Fitz and the Tantrums ‘More Than Just a Dream’ – Album Review
Following the release of their 2010 debut album, ‘Pickin’ Up the Pieces,’ L.A.-based Fitz and the Tantrums became a band to watch. The critically acclaimed record yielded a string of successful singles and guest spots on a variety of late night talk shows, including ‘Kimmel’ and ‘Leno.’ Unsurprisingly, though, some questioned how long the band could maintain the retro soul-pop direction they established on ‘Pieces.’
On their sophomore album, ‘More Than Just a Dream,’ Fitz and the Tantrums prove it’s possible. The six-member outfit keep their sound fresh by throwing in influences other than the ‘60s Motown soul that dominated ‘Pickin’ Up the Pieces.’ Here, they revisit other decades, mixing in ‘80s synths and ‘90s hip-hop beats. By diversifying their approach, Fitz create a sound that doesn’t get dulled or play like a mere gimmick.
Co-vocalist and primary songwriter Michael Fitzpatrick’s past experience as a studio engineer alongside producer Tony Hoffer (Depeche Mode, Phoenix) give ‘More Than Just a Dream’ the same shiny, well-oiled-machine quality that was present on the band’s debut album. At times, it's a little too perfect, and some have called the Fitz sound formulaic.
But on 'More Than Just a Dream,' the result is a handful of incredibly catchy, radio-ready songs like the record’s first single, ‘Out of My League.’ The opening track locks in on a groove, something Fitz and the Tantrums are clearly very accomplished at. The intermittent claps and layered keyboards make for a fun song sure to get more than a few feet tapping.
Tracks like ‘6AM’ soar due to the not-to-be-ignored partnership between Fitzpatrick and fellow lead vocalist Noelle Scaggs. It plays out like a conversation between the two singers and feels like an '80s dance-pop version of Hall & Oates’ ‘She’s Gone.' Likewise, ‘Break the Walls’ and ‘Spark’ are bound to become fan-favorites with their shout-it-out choruses.

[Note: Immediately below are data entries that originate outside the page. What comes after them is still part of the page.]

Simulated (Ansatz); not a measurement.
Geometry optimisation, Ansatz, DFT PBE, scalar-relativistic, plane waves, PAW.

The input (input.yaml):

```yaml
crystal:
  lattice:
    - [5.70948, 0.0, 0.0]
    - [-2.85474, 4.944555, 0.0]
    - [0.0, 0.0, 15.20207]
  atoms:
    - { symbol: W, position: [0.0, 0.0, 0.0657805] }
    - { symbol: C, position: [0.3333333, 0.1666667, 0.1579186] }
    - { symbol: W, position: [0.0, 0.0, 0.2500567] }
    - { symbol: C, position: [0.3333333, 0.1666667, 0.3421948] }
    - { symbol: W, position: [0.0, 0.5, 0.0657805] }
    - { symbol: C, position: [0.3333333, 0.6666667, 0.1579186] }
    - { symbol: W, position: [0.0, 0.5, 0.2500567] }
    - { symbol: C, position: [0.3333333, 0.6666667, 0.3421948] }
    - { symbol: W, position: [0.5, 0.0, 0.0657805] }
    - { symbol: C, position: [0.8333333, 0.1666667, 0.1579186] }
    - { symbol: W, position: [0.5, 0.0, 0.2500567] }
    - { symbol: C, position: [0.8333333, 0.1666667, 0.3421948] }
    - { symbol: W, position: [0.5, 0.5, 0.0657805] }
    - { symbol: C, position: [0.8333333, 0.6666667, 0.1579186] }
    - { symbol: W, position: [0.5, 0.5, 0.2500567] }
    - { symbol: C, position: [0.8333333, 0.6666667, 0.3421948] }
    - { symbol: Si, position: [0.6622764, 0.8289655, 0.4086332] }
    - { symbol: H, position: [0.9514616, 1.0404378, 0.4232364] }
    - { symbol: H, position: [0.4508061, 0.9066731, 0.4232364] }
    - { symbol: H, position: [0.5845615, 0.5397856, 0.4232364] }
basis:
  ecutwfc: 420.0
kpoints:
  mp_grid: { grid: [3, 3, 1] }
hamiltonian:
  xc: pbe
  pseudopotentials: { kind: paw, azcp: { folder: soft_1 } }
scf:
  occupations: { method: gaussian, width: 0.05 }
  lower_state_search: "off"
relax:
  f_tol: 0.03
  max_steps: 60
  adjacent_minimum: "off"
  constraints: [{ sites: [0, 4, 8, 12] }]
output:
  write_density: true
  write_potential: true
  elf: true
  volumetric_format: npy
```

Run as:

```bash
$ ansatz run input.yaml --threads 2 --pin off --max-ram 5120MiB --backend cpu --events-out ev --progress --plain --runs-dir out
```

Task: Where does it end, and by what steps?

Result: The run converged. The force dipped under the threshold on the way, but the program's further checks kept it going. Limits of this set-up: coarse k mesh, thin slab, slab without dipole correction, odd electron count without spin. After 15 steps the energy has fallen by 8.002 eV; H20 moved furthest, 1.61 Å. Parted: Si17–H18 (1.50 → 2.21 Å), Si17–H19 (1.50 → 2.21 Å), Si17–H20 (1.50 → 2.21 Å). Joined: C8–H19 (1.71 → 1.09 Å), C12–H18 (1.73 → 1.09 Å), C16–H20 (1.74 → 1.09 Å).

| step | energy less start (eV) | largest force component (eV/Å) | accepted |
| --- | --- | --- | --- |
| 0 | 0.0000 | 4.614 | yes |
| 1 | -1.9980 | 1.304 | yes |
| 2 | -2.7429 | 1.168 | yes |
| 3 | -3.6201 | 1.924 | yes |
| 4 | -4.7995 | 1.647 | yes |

However, ‘The End’ and ‘Merry Go Round’ are too calculated. The collective “heys” and “ohs” are a bit lifeless, and Fitzpatrick and Scaggs don’t shine quite as brilliantly as they do on other tracks. In these moments, the band sounds burned out on their own creation, which gives credence to the critics who say Fitz’s retro-pop is overwrought and tired.
But more often than not, Fitz challenge themselves and push it in new directions. Drawing from a multitude of influences, the band creates a new-enough experience to keep listeners interested. ‘More Than Just a Dream’ proves the group can find longevity in their eclectic sound.